Season of the snitch
Re: "American showdown" (Metro Times cinema reviews, May 25), the star of High Noon, Will Kane (Gary Cooper), is portrayed as brave, honest, upstanding, certainly not a coward, addressing the townspeople about their duty to fight for their town.
Gary didn’t learn much playing this role when he was called as a witness at the McCarthy hearings, where he and a few other stars turned informer, tattled, snitched and squealed on those who were members of the Communist Party.
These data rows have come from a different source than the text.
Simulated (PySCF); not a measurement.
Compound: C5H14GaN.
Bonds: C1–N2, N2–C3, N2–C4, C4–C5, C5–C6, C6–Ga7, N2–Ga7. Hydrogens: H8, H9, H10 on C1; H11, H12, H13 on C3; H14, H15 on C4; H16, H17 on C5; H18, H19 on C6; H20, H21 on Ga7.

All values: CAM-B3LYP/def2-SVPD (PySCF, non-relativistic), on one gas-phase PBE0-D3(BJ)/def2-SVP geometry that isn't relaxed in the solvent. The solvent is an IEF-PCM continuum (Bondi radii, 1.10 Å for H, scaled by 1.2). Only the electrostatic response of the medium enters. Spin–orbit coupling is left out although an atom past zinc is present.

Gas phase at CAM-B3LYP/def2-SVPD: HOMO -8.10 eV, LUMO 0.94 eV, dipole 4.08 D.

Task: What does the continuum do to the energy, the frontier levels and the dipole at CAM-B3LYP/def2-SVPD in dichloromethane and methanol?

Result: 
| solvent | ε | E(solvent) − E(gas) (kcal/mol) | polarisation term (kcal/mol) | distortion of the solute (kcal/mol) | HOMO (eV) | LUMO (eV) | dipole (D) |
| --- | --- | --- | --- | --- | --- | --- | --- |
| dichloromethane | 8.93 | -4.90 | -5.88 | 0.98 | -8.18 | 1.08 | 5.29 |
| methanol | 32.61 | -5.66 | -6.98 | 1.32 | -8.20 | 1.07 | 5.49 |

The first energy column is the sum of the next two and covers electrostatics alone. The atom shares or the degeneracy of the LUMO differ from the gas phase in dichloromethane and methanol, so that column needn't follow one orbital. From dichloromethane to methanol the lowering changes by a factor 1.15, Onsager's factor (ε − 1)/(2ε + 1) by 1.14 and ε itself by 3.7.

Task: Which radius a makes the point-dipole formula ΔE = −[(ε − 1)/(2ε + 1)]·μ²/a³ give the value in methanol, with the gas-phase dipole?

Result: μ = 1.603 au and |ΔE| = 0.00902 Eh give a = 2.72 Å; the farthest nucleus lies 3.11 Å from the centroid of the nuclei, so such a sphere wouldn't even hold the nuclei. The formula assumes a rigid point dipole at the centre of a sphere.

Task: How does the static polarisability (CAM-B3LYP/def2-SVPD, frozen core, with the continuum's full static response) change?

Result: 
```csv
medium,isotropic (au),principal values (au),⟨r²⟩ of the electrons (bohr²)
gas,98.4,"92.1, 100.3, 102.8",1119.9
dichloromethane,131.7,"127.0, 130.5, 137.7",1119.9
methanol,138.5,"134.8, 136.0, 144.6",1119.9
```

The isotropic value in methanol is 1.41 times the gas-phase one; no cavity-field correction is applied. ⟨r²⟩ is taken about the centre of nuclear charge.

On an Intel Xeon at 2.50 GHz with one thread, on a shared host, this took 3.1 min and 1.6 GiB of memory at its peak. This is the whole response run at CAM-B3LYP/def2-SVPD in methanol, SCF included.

The people outed, and their families, were destroyed, and many were forced to leave the country. Hollywood lost a lot of talent because of these hearings, and the movie industry suffered greatly. —Ray Kell, Madison Heights
Big shot aims low
Re: "All in favor of praying & packing?" (Metro Times, June 1), I am not sure who Chuck Perricone is, but he certainly doesn’t represent the majority in this state. He doesn’t even represent the majority of gun owners. I have to wonder what’s going on in his head if he really believes guns are needed in elementary schools, churches and bars. I guess he’s forgotten what a little alcohol can do during a Pistons game and doesn’t understand that kids and guns don’t mix. Possibly he’s thinking about all the money he can make being a paid lobbyist for the gun industry if he can create another "market" for guns. Maybe he’s thinking about how he can keep his job as a paid gun lobbyist if he satisfies the most extreme faction, the Michigan Coalition of Responsible Gun Owners (MCRGO). I know he isn’t thinking about where all those guns end up and the harm that they do. It’s all about the money and nothing about public safety. Shame on Sen. Cropsey and shame on Mr. Perricone. —Lori Mizzi-Spillane, Troy, firstname.lastname@example.org
Missed the heart
This article, like most others I’ve read, superficially describes some concerns while missing the heart of the issue. An average reader might find himself asking two questions:
1. Why do people want to go around armed?
2. If they do go around armed, why do they insist on being armed [insert prohibited area here]?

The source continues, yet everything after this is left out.